Monday, February 16, 2015

2015

Draft dated jan 21, 2015



Happy new year to me and to you if theres ever somebody reading this post of mine.

And so, yes my new year flashback practice continues. When id think about it at fist, i kinda thought of an empty canvas coz honestly i did just one thing this year. Work. So basically there goes my whole 2014. Summarized in just one word.

January passed with no to few memories. I got to watch fireworks from a small window of my cousin's room and there i wished things would get better. Greeted and kissed my dad a happy new year and slept. Probably one of the worst new year celebration i had.
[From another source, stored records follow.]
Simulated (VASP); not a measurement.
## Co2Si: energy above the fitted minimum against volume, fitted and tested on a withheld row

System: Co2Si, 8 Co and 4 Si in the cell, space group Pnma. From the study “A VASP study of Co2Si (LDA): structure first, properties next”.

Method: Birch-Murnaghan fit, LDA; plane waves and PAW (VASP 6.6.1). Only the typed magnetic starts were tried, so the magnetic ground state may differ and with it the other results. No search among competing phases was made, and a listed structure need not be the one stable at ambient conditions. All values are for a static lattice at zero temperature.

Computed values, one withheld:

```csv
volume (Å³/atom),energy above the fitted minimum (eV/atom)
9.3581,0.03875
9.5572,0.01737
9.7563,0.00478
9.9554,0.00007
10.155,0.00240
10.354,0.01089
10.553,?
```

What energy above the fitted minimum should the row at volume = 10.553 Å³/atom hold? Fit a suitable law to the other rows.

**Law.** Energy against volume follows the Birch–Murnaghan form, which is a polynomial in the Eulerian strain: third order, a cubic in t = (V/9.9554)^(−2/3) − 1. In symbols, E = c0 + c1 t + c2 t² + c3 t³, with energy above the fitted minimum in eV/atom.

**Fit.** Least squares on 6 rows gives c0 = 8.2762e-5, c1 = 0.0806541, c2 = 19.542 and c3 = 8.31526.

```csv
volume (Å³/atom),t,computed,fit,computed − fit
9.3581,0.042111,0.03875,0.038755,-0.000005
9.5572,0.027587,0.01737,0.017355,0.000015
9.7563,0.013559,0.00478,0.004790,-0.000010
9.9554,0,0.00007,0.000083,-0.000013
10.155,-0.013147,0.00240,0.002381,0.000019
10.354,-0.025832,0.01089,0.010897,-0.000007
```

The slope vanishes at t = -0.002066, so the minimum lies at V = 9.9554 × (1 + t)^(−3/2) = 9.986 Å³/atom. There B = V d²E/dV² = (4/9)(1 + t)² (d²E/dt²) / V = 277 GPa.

Love month came by just the same february i got to know through the years. Except that this time ive worried a little bit more of the fact that i still had no one beside me whom i could spend couples day with. And oh, someone did ask but i was shocked and i was scared to say yes so... yes, it blew him off just too soon. End. Of. The. Story. I guess, i wont ever date my entire life.

March was my birthmonth and my tito and tita had a vacation here after 3 years. So i was able to catch up to some of their whereabouts. We went on for a dinner and i overheard them planning for some surprise birthday carols for me. So when carolers appeared behind my seat singing a birthday song, i was half surprised but i pretended to be shocked so i couldnt spoil and dissapoint a moment.

April and May were work months. I got to meet my new headnurse to whom helped me gained my confidence back at work. I got to work hard coz i knew someone believes that im doin my best at work. I lost weight coz i was givin my all. Which led to..

June where i was placed under knife for the second time. My appendix was also taken off my body. Guess it takes another organ to be removed so i could go back to life. I hope.

July, August, September, October were all work days for me. Only by september i was rotated to another area which was more peaceful, less workload, more rest for me. Probably a reward for working so hard on previous duty months. Few days however before i leave and i found myself weeping. Sepanx maybe. Right then i knew ive been separated from the best headnurse im ever gonna meet in my lcp days.

November and December, finally i was able to go back to my roots. I went home for my moms birthday and for the xmas holidays. I was reminded of who i was and the people who would always be there no matter what. I was happy.

Few years back and i only wished of one thing. To pack my bags and leave home. I never thought of what i want or what i will do. I thought i juat needed to get out and everything would follow. Probably one kof the many irrational decision young ones make.

So there goes my 2014. I pray and hope for a happy and healthy 2015.